A complete transformation happens to Bolivia when you leave the well-visited altiplano and places like Uyuni and Sucre. The climate and culture are very different. And it’s not crawling with backpackers – in 2010 at least. To feel it, head east…
….past enormous Santa Cruz and out towards the Chaco wasteland in northern Paraguay and the Pantanal wilderness that buffers western Brazil from Bolivia.
Hot, flat, and more than anything else, low, the country east of the Jesuit mission town of San Jose de Chiquitos was nothing like the Bolivia we’d seen so far, nor the one we’d imagined before we came. But first we had to get there.
The Train from Santa Cruz to San Jose de Chiquitos
From Santa Cruz, a train line runs east to the Brazilian border at Quijarro. It is, or was, known as “The Death Train” – either because it’s a long, hot, bumpy ride, or because of its reputation for accidents, or because people used to ride on the roof so their cargo remained inside, and inevitably fell overboard as the train rattled east. These days, it’s just long, hot and bumpy. We were only going half-way, to San Jose de Chiquitos, a manageable six or seen hour ride.

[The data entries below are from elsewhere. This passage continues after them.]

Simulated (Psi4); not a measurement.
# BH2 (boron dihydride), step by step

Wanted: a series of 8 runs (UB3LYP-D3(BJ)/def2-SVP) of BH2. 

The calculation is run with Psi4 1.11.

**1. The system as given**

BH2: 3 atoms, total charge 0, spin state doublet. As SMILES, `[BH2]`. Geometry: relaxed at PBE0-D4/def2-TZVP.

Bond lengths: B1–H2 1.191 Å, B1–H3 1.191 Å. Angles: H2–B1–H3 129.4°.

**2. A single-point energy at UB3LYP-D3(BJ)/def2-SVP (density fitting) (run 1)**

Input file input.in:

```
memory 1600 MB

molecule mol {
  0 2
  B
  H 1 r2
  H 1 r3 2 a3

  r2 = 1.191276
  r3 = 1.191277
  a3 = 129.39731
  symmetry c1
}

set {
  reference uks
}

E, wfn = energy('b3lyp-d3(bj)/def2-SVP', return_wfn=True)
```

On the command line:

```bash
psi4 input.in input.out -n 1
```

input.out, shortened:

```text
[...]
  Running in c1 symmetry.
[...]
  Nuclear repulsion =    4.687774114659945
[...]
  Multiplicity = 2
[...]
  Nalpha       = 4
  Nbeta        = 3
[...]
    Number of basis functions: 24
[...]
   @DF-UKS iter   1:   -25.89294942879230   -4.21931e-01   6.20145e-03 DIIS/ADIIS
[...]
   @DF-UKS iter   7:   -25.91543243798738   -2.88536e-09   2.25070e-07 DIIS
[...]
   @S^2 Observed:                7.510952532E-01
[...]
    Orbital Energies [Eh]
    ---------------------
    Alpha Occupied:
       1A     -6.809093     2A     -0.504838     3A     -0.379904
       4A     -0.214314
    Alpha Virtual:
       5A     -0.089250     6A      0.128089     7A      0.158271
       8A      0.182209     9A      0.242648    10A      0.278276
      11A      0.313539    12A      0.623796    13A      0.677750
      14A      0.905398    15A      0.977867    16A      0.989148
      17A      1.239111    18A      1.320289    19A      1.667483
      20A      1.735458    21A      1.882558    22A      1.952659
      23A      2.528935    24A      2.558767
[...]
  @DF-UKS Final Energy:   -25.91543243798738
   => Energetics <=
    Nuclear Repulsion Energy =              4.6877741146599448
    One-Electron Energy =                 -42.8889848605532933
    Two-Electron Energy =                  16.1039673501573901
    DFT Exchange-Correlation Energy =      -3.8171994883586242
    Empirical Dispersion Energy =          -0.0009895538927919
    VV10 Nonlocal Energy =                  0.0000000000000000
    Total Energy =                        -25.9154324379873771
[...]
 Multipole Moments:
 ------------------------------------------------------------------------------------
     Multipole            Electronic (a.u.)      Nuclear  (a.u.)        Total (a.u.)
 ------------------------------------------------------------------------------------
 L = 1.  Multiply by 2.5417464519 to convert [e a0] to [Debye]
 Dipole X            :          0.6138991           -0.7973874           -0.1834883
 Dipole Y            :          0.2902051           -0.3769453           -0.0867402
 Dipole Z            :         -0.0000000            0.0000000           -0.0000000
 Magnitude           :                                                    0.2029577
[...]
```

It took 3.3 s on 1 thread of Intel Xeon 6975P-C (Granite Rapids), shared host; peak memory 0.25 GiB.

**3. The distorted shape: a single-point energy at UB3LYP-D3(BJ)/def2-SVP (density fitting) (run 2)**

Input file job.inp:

The train left at noon. At ten minutes to, the ticket lady refused to sell us tickets because she wasn’t sure we’d get to the platform before it left (fifty meters is a long time to cover in ten minutes). She advised us to buy the tickets on board. But the policeman wouldn’t let us onto the platform without tickets. Our travel companion A raced off to try again, and as soon as he did, the policeman closed and locked the platform door! So I raced off after A to tell him not to waste our money. We had missed the train.
A man approached us and said he could outrun the train and drop us at the next station before the train got there. We struck a deal – if we made it, we’d pay gratefully. If not, he’d bring us back to the main station at no charge. We all hightailed it out of the station, threw our junk in the trunk and roared out of the carpark. Halfway to the next village we sped along parallel to the train tracks. Over my shoulder I saw the bright headlight of the train, about three kilometers away. We were going to make it.
When we got to the station at Cotoca, the train was about five minutes behind us. We paid our helpful taxi driver and walked off the platform to where everyone else was standing, right on the rocks by the tracks. I suddenly saw why the train took so long to get to Cotoca. It was lumbering along, blaring its horn at all the carefree pedestrians strolling down the rails. Only at the last conceivable second did they leap out of the way.
We saw a few empty seats in a wagon and prepared to climb in. Before the train had even stopped, I was shouldered out of the way by a tiny woman with a big basket of chicken skewers. She hauled herself aboard and I suddenly thought, rather irrationally, “this is one of those little trains that doesn’t stop, it just rolls slowly along while everyone piles in”. So I followed this woman, hauling my 25 kilogram backpack onto a moving train, almost toppling over backwards but somehow staying upright long enough to stumble in, turn right and dump everything on the first three free seats I saw. Yon and A were aboard before the train stopped too – quite remarkable given the amount of luggage we had and how narrow and steep the entrance was.
Once aboard, it was the lunch ladies’ time to shine. As we settled ourselves in, and the train stopped, then set off again, they were marching up and down the aisle, fiercely advertising their wares: “Chicken skewers!” “Coconut juice! Nice and cold!” “Paraguay Pancakes!” “Refrescos!” “Chicken and Rice! Very delicious!”
No sooner did they all get to the end of the train than they turned around and came back. This went on for the next two hours as we bounced and bundled our way down the tracks out of the village and into the flat, scrubby wasteland beyond.
After a chicken skewer, chicken and rice (yummy, like risotto), two coconut juices and a whole cake, we lay back as best we could in the heat and tried to rest. Six hours to San Jose de Chiquitos!